Evasion skills are a large part of the training curriculum. Favored over blocks, evasion techniques are efficient and keep the hands and legs free for more offensively minded work. The body is taught to move from the line of attack before or after contact is made.
Evasion is generally made up two specific distances: moving before contact or moving after contact is made. Each distance has its own unique application. Your skills, situation, and environment will dictate which one happens. Regardless, you need to understand how to evade from both distances.
Training begins with students learning how to remove themselves from the line of danger without contact. A partner simply walks towards you and you step out of the way. The objective is to move the body as a complete unit. This simple drill can progress in so many ways and here are just a few examples: by adding more partners walking towards you; rolling out of the way instead of stepping; adding a kick, punch or grab as you walk towards your partner; or beginning from the ground instead of standing. It sounds so simple but it is amazing to see how many students leave parts of themselves behind as they move, saving the body but sacrificing legs or arms. Drills progress to putting the attacker down or strikes of sorts. During the whole process students start to build great observation skills, an important part of self defense. If you look closely all the signs that someone is attempting something are all there, you just never noticed the movement.

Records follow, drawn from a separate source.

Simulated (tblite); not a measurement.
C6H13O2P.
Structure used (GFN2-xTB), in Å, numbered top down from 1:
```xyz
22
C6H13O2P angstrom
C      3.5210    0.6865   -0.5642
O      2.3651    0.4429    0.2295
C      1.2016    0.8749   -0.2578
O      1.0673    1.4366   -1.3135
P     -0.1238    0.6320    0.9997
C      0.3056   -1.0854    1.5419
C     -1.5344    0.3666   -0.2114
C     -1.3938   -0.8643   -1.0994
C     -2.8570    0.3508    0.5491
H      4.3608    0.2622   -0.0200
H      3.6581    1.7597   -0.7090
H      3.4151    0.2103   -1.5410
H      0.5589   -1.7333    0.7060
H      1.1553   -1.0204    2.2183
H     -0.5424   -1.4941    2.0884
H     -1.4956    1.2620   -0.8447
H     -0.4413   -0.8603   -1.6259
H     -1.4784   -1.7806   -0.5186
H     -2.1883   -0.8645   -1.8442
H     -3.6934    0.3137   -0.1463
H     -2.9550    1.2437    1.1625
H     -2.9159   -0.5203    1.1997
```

In the same fashion students learn how to move from the 'line of danger' after contact is made. One partner pushes the other - upon contact the body moves away. You can use a fist, hand, foot, elbow or any array of weapons with this drill. Just wait for contact and move after you feel it. As your skills and confidence grows increase the intensity, speed or add more attackers. Learning how to defend yourself from this distance is a great skill to have in your arsenal.